Sextant - click to enlarge

Click image to enlarge.

Sextant

Catalogue number:
1983.0245.02

Inscriptions:
"PISTOR & MARTINS BERLIN" and "802"

Dimensions:
radius 6.25 inches

Discussion:
Carl Philipp Heinrich Pistor (1778-1845) was an employee of the Prussian Postal Service who, having learned about optics and precision mechanics, opened an instrument workshop in Berlin in 1813, and who went into partnership with his son-in-law, Carl Otto Albrecht Martins (1816-1871) in 1841. Pistor & Martins remained in business until the early 1870s, specializing in large instruments for positional astronomy. Pistor & Martins instruments in the United States include the meridian circle at the University of Michigan (1854) and the meridian circle at the U.S. Naval Observatory (1865). American also bought several prismatic sextants based on Martins’ Prussian patent of 1843–a patent describing sextants and reflecting circles with a rectangular prism in place of the horizon glass found on ordinary instruments.
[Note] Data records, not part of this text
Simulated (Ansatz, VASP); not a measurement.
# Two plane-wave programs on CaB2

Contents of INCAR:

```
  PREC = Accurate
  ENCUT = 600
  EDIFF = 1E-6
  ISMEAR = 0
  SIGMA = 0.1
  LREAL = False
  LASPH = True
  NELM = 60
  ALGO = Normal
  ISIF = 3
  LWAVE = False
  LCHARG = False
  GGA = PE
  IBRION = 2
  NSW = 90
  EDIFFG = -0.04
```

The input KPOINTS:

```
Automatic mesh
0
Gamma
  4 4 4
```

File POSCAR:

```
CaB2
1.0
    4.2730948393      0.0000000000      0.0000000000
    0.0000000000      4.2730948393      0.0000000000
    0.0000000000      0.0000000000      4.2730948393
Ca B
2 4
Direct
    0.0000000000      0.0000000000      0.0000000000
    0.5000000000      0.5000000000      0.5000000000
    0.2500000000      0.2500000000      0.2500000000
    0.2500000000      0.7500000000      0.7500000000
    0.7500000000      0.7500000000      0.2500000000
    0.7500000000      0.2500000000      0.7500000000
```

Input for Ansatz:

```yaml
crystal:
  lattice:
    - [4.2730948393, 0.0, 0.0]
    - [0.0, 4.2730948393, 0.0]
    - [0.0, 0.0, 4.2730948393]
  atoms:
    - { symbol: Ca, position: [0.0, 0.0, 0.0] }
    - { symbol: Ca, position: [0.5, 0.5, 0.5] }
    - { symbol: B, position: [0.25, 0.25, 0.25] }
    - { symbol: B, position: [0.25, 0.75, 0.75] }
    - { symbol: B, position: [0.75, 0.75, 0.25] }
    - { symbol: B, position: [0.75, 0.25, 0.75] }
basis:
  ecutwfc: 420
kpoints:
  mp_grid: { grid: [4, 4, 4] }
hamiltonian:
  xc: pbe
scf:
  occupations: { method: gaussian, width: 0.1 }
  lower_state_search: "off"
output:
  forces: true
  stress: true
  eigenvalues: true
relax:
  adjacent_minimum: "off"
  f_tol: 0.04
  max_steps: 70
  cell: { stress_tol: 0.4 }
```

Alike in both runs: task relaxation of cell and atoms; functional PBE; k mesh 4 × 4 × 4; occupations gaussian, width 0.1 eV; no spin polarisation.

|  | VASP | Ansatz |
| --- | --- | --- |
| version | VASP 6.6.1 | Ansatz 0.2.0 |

These bits and pieces are is all that remain of the prismatic sextant that was ordered in 1871 by Edward S. Holden, a recent graduate of the U.S. Military Academy who was then teaching math to cadets at West Point. In 1873, when the prismatic sextant arrived from Germany, Holden was working as an astronomer at the U.S. Naval Observatory. In 1877 Holden sold it to Charles A. Young for the new John C. Green Astronomical Observatory at Princeton University, noting that it had cost him $198.50. The frame is brass. The silvered scale is graduated every 10 minutes from -10o (actually numbered 350) to +255o and read by vernier with tangent screw and magnifier.

Ref: Elias Loomis, Practical Astronomy (New York, 1855), pp. 101-102.

Charles A. Young papers, Princeton University Archives.